The article below was drafted by Laura Schrauth who is a licensed attorney involved in sport, entertainment, intellectual property, and business law. As a law student, she participated in the American Bar Association Intellectual Property Section’s Law Student Reporters program and has been published in law reviews and practice magazines throughout the United States. When she’s not working, Laura enjoys all things music, cooking shows, and the Chicago Cubs. She can be found on Twitter @LauraSchrauth17.
The term “celebrity” has come to mean many things in 2020. Once reserved for movie stars, recording artists, and professional athletes, technology has opened the term up to include those with popular YouTube or gaming channels, social media influencers, and even amateur athletes. Although the term has changed meanings to include more people than ever before, the law in the United States protecting “celebrity” has remained the same.
In the United States, celebrities often market themselves using what are commonly called rights of publicity. These rights fall under federal trademark protections, chiefly section 43 of the Lanham Act. This section allows individuals the rights to limit or control how their name, image, and likeness (NIL) are used in marketing. While everyone is entitled to these federal protections, only 33 of the 50 states recognize any rights of publicity on the state level, and unsurprisingly, only California and New York have comprehensive practices.
Recent controversy has sparked conversations about how far these NIL rights go when the NCAA (National Collegiate Athletic Association) voted to change their policy that forbids college athletes from capitalizing on their own rights of publicity at risk of forfeiting their amateur status to one that allows the athlete to exercise rights of publicity while remaining NCAA eligible. Beginning in 2021, college athletes will be allowed to share in the profits that universities and athletic companies generate by using their NIL. Many opponents argue that this decision is unwise, as most top preforming college athletes are already afforded many luxuries by their universities, while others are glad for the change, noting that those with shorter careers will gain the most benefit from cashing in sooner rather than later in their college years.
One notable example of the latter’s argument can be seen in recent Olympic swimming champions Missy Franklin and Katie Ledecky. Even though the Olympic Committee eliminated their amateurism requirement in 1971, the NCAA only voted for the 2021 change at the end of 2019. After the 2012 Olympic season, gold medal winner Missy Franklin had to turn down millions of dollars in endorsements in order to return back to her college swim team. By the 2016 Olympics, Franklin could not keep up with the new talent, and found herself without any offers for endorsements. That same year, 2016 champion Katie Ledecky decided to quit her college swim team in order to avoid making that same mistake. Both swimmers expressed their disappointment in having to choose between the two.

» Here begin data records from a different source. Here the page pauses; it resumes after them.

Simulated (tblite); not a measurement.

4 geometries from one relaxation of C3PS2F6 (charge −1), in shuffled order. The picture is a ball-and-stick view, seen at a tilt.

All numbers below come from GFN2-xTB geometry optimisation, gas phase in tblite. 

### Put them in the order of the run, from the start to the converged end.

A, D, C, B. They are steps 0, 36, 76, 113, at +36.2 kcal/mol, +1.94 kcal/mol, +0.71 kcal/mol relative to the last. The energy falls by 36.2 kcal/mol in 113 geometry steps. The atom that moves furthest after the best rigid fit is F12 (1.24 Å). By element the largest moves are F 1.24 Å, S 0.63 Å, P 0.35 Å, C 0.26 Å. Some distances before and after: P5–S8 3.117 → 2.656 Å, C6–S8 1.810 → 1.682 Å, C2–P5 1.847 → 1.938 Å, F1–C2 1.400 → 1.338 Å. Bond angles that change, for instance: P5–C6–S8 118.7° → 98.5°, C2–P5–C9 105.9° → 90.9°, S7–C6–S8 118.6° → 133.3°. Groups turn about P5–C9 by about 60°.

Senator Richard Burr, an opponent of this decision, proposed that student athletes should now be taxed for athletic scholarships, citing them as income. Critics of that idea counter that only endorsement money should be taxed as income, because the scholarship is still the only compensation universities give student athletes in consideration of playing for their school. Others question the profitability of student athletes to universities and athletic companies, who prior to the rule kept 100% of all jersey and apparel monies, where students are now in a position to control their own NIL. This should not interfere with university or apparel company profits, however, because it is via those mediums that student athletes gain their exposure in the first place, which encourages student athletes to participate for their own benefits. Fee agreements could easily be incorporated into athletic contracts, wherein universities, companies, and players could come to mutual understandings of how those NIL rights can be utilized by them all. Rather than losing a share in anything, players now have the opportunity to gain a share in their own marketing, which could serve as encouragement for student athletes to stay in collegiate athletics, rather than leave early to pursue professional or monetary opportunities instead.
While controversial, this seems to be a good move for the NCAA. No longer will student athletes have to decide which persona, student or athlete, to attach to in order to maximize their careers or career potential. Going into the 2020 Olympics, we will see athletes who are both.